The Imitation Game (2014) – reviewed by George

Benedict Cumberbatch got a well-deserved Oscar nod for his portrayal of Alan Turing in this World Wat II spy drama, and the rest of the cast is equally strong. During the war the Nazis had Enigma, a letter-substitution code that changed every day, and required billions of combinations to solve it – every day. The British government was desperate and hired not only cryptographers, but also crossword champs, and other people adept at puzzles.

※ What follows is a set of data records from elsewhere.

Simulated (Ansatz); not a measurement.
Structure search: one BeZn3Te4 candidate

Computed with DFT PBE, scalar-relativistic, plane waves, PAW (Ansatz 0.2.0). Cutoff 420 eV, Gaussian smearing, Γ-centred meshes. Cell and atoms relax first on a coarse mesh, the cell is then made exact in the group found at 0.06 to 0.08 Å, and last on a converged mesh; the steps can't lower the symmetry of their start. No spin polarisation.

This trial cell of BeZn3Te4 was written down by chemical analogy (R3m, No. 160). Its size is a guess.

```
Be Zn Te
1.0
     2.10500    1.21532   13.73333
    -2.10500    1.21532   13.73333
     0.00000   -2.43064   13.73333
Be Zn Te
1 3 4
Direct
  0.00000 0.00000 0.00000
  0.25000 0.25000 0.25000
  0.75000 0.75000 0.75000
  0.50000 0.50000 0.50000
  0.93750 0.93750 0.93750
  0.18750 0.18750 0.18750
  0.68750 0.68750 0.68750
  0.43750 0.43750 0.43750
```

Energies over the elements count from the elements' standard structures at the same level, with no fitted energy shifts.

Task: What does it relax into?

Turing was part of a small group played by Matthew Goode, Keira Knightley, Alan Leech, and Matthew Beard. While the rest worked on a quick way to get through all the options, Alan worked on an “Enigma machine”, a machine that would go through the possibilities faster than any group of humans could. He kept having problems until one of the others pointed out that the first message of the day, at 6 a.m., always mentioned the word “weather”, and someone else chimed in that they always closed with “Heil Hitler”. Given words of a known length that would always appear gave the machine fewer options to examine, and it worked. That breakthrough scene is one of the most exciting and suspenseful, thrilling and satisfying, scenes I’ve ever witnessed in a film.
And Alan’s tragedy that follows immediately is one of the most heartbreaking sequences; it’s just incredibly sad. We know from BBC’s (and PBS’s) “Bletchley Circle” that no one could ever know what the code breakers did, but far from being celebrated Alan was vilified, arrested for gay behavior, and sentenced to “chemical castration”, a two-year course of estrogen injections. At the end of the sentence he killed himself. And is that crazy or what? Chemically turning a man into a quasi-female sounds counter-intuitive to me – why not inject him with testosterone to make him more masculine?
You’ll also be stunned at the decision to act on only a fraction of the translations so that the Nazis would not know that the code had been broken. That meant letting British military men in all the forces, and a fair number of civilians, die in order to keep the breaking of the code a secret. Personally I don’t agree with this either; I think the Nazis would have been both physically and mentally unable to leave off writing “Heil Hitler” at the end of each message, so that even if they changed the code it could always be rebroken. Couldn’t it?